There has been a push recently to get the treasury department at our company to move on to our SAP system so that we can reduce the number of non-SAP systems that we must support. They are resisting because they say that they heard SAP can not handle FAS133. Unfortunately, I do not know what FAS133 is and no one I have talked to seems to know if SAP can handle it. Are you familiar with FAS133 and does SAP have functionality to deal with it?
The short answer is YES.
The long answer is, FASB133 refers to Rule #133 of the Financial Accounting Standards Board, which as of January 2001 regulates, among other things, how derivatives are to be accounted for when companies use them for hedging. For example, if a US-based company enters into a contractual agreement today to pay one of its vendors Great British Pounds (GBP) for some product or service in one years time, they may then also immediately enter into a foreign exchange (FX) contract with another party to buy GBP, one year from now, in order to lock in or hedge the currency exposure created by the vendor agreement.
Over its life the FX contract must be periodically revalued and, unless certain conditions dictated in FASB133 are met, this rule requires that all fluctuations in value must be recognized in the company's earnings (P&L) rather than simply reflected on its balance sheet as OCI (other compensatory income).

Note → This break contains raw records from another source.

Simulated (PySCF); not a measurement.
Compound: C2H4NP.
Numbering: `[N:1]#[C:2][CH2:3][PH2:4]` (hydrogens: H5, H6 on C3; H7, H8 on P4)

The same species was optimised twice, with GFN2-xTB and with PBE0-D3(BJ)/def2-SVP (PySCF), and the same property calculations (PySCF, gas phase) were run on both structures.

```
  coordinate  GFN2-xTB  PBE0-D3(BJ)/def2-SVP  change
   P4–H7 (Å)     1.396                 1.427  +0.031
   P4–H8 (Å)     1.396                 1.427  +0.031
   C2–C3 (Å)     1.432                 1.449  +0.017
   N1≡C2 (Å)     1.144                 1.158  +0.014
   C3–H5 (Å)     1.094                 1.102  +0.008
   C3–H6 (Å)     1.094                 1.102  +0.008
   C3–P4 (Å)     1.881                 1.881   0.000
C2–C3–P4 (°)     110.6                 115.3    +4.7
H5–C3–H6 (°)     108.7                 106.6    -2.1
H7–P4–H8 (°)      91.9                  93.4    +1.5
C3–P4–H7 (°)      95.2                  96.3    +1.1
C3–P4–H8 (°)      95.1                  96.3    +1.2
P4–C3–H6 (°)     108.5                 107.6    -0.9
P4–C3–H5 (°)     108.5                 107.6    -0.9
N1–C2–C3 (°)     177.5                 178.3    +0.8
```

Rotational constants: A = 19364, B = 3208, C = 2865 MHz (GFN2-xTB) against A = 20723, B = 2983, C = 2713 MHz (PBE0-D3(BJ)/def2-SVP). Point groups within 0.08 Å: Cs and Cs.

In the SAP R/3 4.7 release (or SAP R/3 4.6C release, with the SAP Corporate Finance Management CFM Bolt-on), SAP provides a comprehensive set of tools in its Hedge Management functionality that enables companies to meet all of the statutory requirements of FASB133, including exposure documentation, effectiveness testing, hedge relationship management and accounting treatment (both effective and ineffective portions of a derivative).